As approved, H.R. 3 provides $225.5 billion to
highway programs, $52.3 billion to transit
programs, with the remaining $6.1 billion for
safety programs administered by the National
Highway Traffic Safety Administration and
Federal Motor Carrier Safety Administration.
The legislation essentially guarantees states
what TEA-21 provided in addressing donor/donee
concerns. Like TEA-21, H.R. 3 guarantees each
state a minimum rate of return of 90.5 percent,
calculated against a “scope” of 92.6 percent of
total highway spending. During TEA-21, the 90.5
percent guarantee was undermined by a
combination of factors, including additional
Member earmarks in the appropriations process
and the allocation of discretionary funds.
When the House completed its work on the
legislation, more than 4,100 project earmarks
were authorized, totaling about $12.4 billion.
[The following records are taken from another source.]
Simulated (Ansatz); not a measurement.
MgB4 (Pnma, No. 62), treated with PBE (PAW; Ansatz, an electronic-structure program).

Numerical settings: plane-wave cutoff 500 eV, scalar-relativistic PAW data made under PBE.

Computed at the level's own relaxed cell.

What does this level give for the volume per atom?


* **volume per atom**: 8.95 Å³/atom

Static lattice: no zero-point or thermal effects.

The total amount of funding that is implicated
by these projects is unknown, since often the
earmarked amounts represent only a small portion
of the total project costs, with state and local
areas funding the remaining costs using federal
funds provided under H.R. 3 as well as state and
local revenues.
An effort to raise the House spending level to
$318 billion, a benchmark set by last year’s
Senate bill, was defeated on a 190 to 235 vote.
However, H.R. 3 does include a “reopener”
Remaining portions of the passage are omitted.